12

I have a map with objects that needs to be released before clearing the map. I am tempted to iterate over the map and remove/release objects as I walk through it.

Here is a mock up example https://play.golang.org/p/kAtPoUgMsq

Since the only way to iterate the map is through range, how would I synchronize multiple producers and multiple consumers?

I don't want to read lock the map since that would make delete/modifying keys during the iteration impossible.

JeffJen
  • 121
  • 1
  • 4
  • We need more of the context to work with this. What does the map contain? Is it huge? How fast is releasing a thing? (What _is_ releasing?) Is it a disaster if a released object is used by another goroutine, and if so, what determines how long an object picked out of the map remains in use? What is the application and what are its priorities (e.g. maximizing throughput vs. limiting latency)? – twotwotwo Nov 06 '16 at 00:03

3 Answers3

7

There are a bunch of ways you can clean up things from a map without racy map accesses. What works for your application depends a lot on what it's doing.

0) Just lock the map while you work on it. If the map's not too big, or you have some latency tolerance, it gets the job done quickly (in terms of time you spend on it) and you can move on to thinking about other stuff. If it becomes a problem later, you can come back to the problem then.

1) Copy the objects or pointers out and clear the map while holding a lock, then release the objects in the background. If the problem is that the slowness of releasing itself will keep the lock held a long time, this is the simple workaround for that.

2) If efficient reads are basically all that matters, use atomic.Value. That lets you entirely replace one map with a new and different one. If writes are essentially 0% of your workload, the efficient reads balance out the cost of creating a new map on every change. That's rare, but it happens, e.g., encoding/gob has a global map of types managed this way.

3) If none of those do everything you need, tweak how you store the data (e.g. shard the map). Replace your map with 16 maps and hash keys yourself to decide which map a thing belongs in, and then you can lock one shard at a time, for cleanup or any other write.

There's also the issue of a race between release and use: goroutine A gets something from the map, B clears the map and releases the thing, A uses the released thing.

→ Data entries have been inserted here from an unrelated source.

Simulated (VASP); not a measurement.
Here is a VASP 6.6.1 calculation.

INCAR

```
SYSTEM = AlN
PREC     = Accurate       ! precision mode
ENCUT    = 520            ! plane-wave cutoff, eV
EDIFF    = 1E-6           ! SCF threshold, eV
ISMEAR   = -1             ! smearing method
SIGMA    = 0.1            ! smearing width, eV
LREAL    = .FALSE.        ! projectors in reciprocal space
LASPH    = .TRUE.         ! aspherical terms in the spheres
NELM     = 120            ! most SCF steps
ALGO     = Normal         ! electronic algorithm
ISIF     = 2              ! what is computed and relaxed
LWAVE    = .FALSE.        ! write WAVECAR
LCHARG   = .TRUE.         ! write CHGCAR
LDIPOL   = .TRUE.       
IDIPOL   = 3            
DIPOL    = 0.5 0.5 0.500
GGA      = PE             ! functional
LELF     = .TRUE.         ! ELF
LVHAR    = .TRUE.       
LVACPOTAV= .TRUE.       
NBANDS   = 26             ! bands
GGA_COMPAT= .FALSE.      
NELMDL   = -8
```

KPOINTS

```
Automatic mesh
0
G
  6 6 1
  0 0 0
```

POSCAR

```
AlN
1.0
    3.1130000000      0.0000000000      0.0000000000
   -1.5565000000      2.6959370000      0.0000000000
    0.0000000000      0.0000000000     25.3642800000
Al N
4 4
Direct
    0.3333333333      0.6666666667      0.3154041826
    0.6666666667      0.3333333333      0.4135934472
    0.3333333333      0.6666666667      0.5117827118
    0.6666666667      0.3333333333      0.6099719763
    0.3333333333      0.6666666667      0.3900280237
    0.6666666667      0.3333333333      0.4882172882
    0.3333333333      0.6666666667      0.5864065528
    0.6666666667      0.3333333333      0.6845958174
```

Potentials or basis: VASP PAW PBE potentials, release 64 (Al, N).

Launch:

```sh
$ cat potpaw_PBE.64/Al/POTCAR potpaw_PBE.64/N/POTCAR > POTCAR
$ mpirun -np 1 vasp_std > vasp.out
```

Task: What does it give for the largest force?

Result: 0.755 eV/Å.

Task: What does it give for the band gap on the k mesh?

One strategy there is to lock each value while you use or release it; then you need locks but not global ones.

Another is to tolerate the consequences of races if they're known and not disastrous; for example, concurrent access to net.Conns is explicitly allowed by its docs, so closing an in-use connection may cause a request on it to error but won't lead to undefined app behavior. You have to really be sure you know what you're getting into then, though, 'cause many benign-seeming races aren't.

Finally, maybe your application already is ensuring no in-use objects are released, e.g. there's a safely maintained reference count on objects and only unused objects are released. Then, of course, you don't have to worry.

It may be tempting to try to replace these locks with channels somehow but I don't see any gains from it. It's nice when you can design your app thinking mainly in terms of communication between processes rather than shared data, but when you do have shared data, there's no use in pretending otherwise. Excluding unsafe access to shared data is what locks are for.

twotwotwo
  • 28,310
  • 8
  • 69
  • 56
4

You do not state all the requirements (e.g. can the release of multiple objects happen simultaneously, etc) but the simplest solution I can think of is to remove elements and launch a release goroutine for each of the removed elements:

for key := range keysToRemove {
    if v, ok := m[k]; ok {
        delete(m, k)
        go release(k, v)
    }
}
kostya
  • 9,221
  • 1
  • 29
  • 36
  • Does the method given in this answer actually suffice? (Esp. after the 1.6 changes?) Is there a place in the language specification where this is cleared up / definitively answered? – BadZen Nov 05 '16 at 20:08
  • In the code sample above the map is accessed from a single goroutine, so no synchronisation is necessary as there is no concurrent access. – kostya Nov 06 '16 at 09:56
  • Of course OP is assuming there will be concurrent writers during the iteration. He says: "I don't want to read lock the map since that would make delete/modifying keys during the iteration impossible." Just because he doesn't /show/ the writers doesn't mean they're not involved. – BadZen Nov 06 '16 at 13:30
  • I am not quite sure what the question is. If you are asking if it is safe to read/write a map from multiple goroutines without synchronisation then the answer is no. However sometimes it is possible to re-write the code to make access single threaded. That is what I attempted to show in my answer by moving `delete(m, k)` out of a separate goroutine. It is hard to tell if this answer meets OP requirements though as there are not enough of them in the question. – kostya Nov 08 '16 at 08:05
2

Update August 2017 (golang 1.9)

You now have a new Map type in the sync package is a concurrent map with amortized-constant-time loads, stores, and deletes.
It is safe for multiple goroutines to call a Map's methods concurrently.


Original answer Nov. 2016

I don't want to read lock the map

That makes sense, since a deleting from a map is considered a write operation, and must be serialized with all other reads and writes. That implies a write lock to complete the delete. (source: this answer)

Assuming the worst case scenario (multiple writers and readers), you can take a look at the implementation of orcaman/concurrent-map, which has a Remove() method using multiple sync.RWMutex because, to avoid lock bottlenecks, this concurrent map is dived to several (SHARD_COUNT) map shards.
This is faster than using only one RWMutex as in this example.

VonC
  • 1,262,500
  • 529
  • 4,410
  • 5,250